Report: we played "Paper Chase" last night from the Starter Set. The scenario is intended as an introduction for both players and keeper, and is written to be played with one of each. I slightly modified the setting to allow, and justify, three players.
I used the full rules to build investigators, rather than using the pregens or 'quick build', because I wanted to give the players some agency over who they created and their specialisms - plus I reasoned that I could explain a little of what the characteristics and skills meant whilst they were rolling then up. I think that worked well, and I was surprised how quickly their stats led to them choosing professions (a cook who used to be in the army, a British socialite visiting the area and an American born mechanical engineer of Chinese heritage). These free choices led to their skills options which they enjoyed distributing their specialisms in. The mechanical engineer is an amateur magician, it turns out!
I explained to them that the Arnoldsburg Library hosted the monthly meetings (first Tuesday of the month) for the "Society for the Exploration of the Unexplained" and told them they had turned up to this month's meeting... But why weren't they in attendance last month? (Encouraging them to think a bit about why their character might not have been there). I'd decided that just the three of them were there, and as they'd not been there last month the weren't aware that this month's meeting was cancelled. Then I moved into the 'hook' of the scenario - Timothy entering and looking for help from the society with the mysterious robbery of some of his late uncle's books.

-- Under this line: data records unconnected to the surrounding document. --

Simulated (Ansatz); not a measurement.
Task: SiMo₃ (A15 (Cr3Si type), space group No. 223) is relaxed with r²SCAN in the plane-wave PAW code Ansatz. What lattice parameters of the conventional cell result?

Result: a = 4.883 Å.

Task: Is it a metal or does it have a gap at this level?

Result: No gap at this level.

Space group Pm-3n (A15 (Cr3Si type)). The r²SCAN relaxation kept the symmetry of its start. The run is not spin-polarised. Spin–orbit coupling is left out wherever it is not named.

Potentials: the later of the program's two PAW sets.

The scenario is quite simple, and not particularly dangerous for the investigators, so I'd gambled on them surviving this one - and being able to use the same investigators for the next one. Luckily, they did survive - despite one of them blundering in somewhat recklessly during the sole dangerous vignette. I'd deliberately had them leave the 'verbose' character traits and 'connections' from the back of their investigator sheets free - and I'm hoping to revisit that before the second scenario. There was definitely a more gung-ho investigator emerging, and one much more nervous and considered. I'll let them formalise this next time to make the 'role playing' more explicitly part of them choosing their investigator's actions. I was happy to let the player (rather than the character) guide the actions for this scenario though. (As beginners to RPGs I think baby steps might be needed).
We did end up using Zoom (we're already Zooming, and one of them is a bit resistant to trying too many new things at once), plus a web based dice roller for all the public D100 rolls - which I made them do often. I also was nudging then away from "can I roll?" to describe "what you want to do, and I'll decide if it's a roll". By the end, they'd got that.
I'd downloaded some nice handouts (diary entries, photo of a character) that I found online as "Paper Chase" actually only had one and I thought that sending them would 1. Break up the experience for the players and 2. Give me a chance to glance at my notes. The full Investigator's Book (not in the Starter Set) that I own provided me with a list of typical names from the period. These are essential when your players want to quiz other n.p.c.s, and you're ad-libbing people that the scenario didn't cover. If I had one criticism of the Starter Set for keepers (aside if the first scenario being a little handout light) is that it doesn't really warn you that this unscripted npc stuff can be the case - and having at least a few names to hand can be the difference between a character being seamlessly integrated or bring blindingly obviously not important. ("He says his name is ... Erm... Erm... Hang on....er John" is a particularly obvious way to spot an npc as being someone insignificant).
My players (as you'd hope) defied all rational logic, and took surprising decisions in where they went and what they tried - but only on a couple occasions did "Timothy" have to nudge them to try something other than creeping around his house. I don't think they felt railroaded though.
The unified skills and characteristics rolls make CoC 7e a doodle for new players to get how performing a "check" works, and the "hard" and "extreme" is also very easy to implement. I really like that, and it's ever so easy to explain as you go.
I was pleased my players encountered temporary madness through sanity loss, physical injury and opposed rolls which came up naturally within the scenario. Combat wasn't required (despite the gung-ho cook's efforts), so that'll come next time I think.
I ended the session with them rolling to see if their skills they successfully used were improved - which is intuitive and logical in it's operation.